WASHINGTON, DC, June 8 — For pilgrims on the Seton Route of the National Eucharistic Pilgrimage, Saturdays have become a day of transition as members of the Franciscan Friars of the Renewal (CFRs) who have journeyed with them normally for a week depart and new pilgrims arrive.


This is so that the maximal number of CFRs are able to share in the grace of the Pilgrimage and so that the Franciscans’ important apostolates to the poor are able to continue throughout the 65 days of the journey.  The same transitions are occurring on the Serra (western), Marian (northern) and Juan Diego (southern) Routes.


Without the upfront commitment of the CFRs to guarantee priestly accompaniment of the Blessed Sacrament and pilgrims along all routes, the National Eucharistic Pilgrimage likely would never had been able to happen.


Today saw the departure of five CFRs: Father Michelangelo Best, Brother Paul Joseph Jones, and three postulants who hope to become novices on July 22: Joseph Dumais, Ryan Box, and Jeremy Krygowski.


All five arrived on June 1 in the city of brotherly love and traveled on the Pilgrimage through the Archdiocese of Philadelphia, the Diocese of Harrisburg, the Archdiocese of Baltimore and are finishing with a Mass and procession in the Archdiocese of Washington.


For Father Michelangelo, the pilgrimage began one week after his May 25 priestly ordination at St. Patrick’s Cathedral in New York by Cardinal Timothy Dolan.


When asked what it was like to spend his eighth to fifteenth days of priestly life in an extraordinary Eucharistic pilgrimage, he said, “I think my overall reaction is one of gratitude. It's by God's providence that my ordination took place during this Eucharistic Pilgrimage and it's been an absolute joy to be able to celebrate and concelebrate Mass in all of these beautiful churches, cathedrals and basilicas and to carry our Lord in procession to his people. It’s been an absolute honor and a real grace and I'm extremely thankful.”
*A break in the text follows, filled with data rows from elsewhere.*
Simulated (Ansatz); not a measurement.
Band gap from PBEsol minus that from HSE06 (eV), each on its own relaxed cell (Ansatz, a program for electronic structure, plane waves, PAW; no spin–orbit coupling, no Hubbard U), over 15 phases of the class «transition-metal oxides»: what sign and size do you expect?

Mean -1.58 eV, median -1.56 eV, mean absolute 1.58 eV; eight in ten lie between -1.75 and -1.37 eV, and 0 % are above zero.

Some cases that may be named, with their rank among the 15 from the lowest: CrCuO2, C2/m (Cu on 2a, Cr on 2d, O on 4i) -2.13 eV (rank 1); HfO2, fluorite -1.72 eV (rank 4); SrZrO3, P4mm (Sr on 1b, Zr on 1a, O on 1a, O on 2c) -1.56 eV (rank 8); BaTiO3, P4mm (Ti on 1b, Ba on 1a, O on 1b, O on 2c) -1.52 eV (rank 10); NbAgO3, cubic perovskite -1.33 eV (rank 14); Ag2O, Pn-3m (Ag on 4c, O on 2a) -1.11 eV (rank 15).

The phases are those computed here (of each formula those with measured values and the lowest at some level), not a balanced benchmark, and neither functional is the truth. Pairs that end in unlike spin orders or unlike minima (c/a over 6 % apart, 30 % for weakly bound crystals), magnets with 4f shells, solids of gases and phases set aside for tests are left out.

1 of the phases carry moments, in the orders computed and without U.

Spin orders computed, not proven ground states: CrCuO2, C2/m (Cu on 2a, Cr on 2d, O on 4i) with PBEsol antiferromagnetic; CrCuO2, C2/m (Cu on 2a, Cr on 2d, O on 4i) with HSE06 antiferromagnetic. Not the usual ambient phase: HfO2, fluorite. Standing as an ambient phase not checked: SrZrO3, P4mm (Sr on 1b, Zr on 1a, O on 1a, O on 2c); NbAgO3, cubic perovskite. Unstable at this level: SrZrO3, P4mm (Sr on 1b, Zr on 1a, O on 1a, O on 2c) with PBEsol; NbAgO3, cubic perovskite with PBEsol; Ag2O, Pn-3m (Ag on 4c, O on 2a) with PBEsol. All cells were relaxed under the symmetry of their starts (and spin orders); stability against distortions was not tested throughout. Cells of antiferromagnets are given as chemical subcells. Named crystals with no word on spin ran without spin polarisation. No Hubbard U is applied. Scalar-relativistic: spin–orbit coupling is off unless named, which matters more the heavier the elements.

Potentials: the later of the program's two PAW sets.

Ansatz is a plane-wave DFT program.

He said the highlights of his time on pilgrimage have been “just seeing the church come out in full force. It gives me hope to know that the church is very much alive and very much concerned about the Eucharist.”


He added, “Seeing the beauty of the processions and the amount of work that people put in behind the scenes was really moving. It was very obvious that days went into preparation for a few seconds or a few moments of our Lord passing by. For me, that was very moving.”


He said the biggest surprise of his Eucharistic octave was “how much I've enjoyed it and how much I fell in love with the team and with our Lord again in the Eucharist.”


Fr. Michelangelo was a big hit among both the pilgrims making the entire 65-day journey and also children who met the pilgrims in various location because of his capacity, like St. John Bosco, to do magic tricks. He said he taught himself to do magic when he was in Guatemala and didn’t speak Spanish at the beginning, that it was a way to interact with children and keep them excited in some of the CFR activities.


Another departing pilgrim is Brother Paul Joseph of Oak Grove Jones, someone to whom all pilgrims looked up during his time, owing partially to his 6 foot 7 inch height, which once came in handy holding an umbrella over the Blessed Sacrament when the monstrance was being carried by a priest who was himself quite tall.


He said the highlights of the week were “definitely the processions, seeing people pull out all the stops out of love for Jesus in the Eucharist. The beauty of that and of people's devotion and love for Jesus really inspired me.


“I came here definitely desiring to be a witness, but I've really been witnessed to, and my own faith in the Eucharist has certainly been deepened and renewed. I'm just incredibly grateful for that.”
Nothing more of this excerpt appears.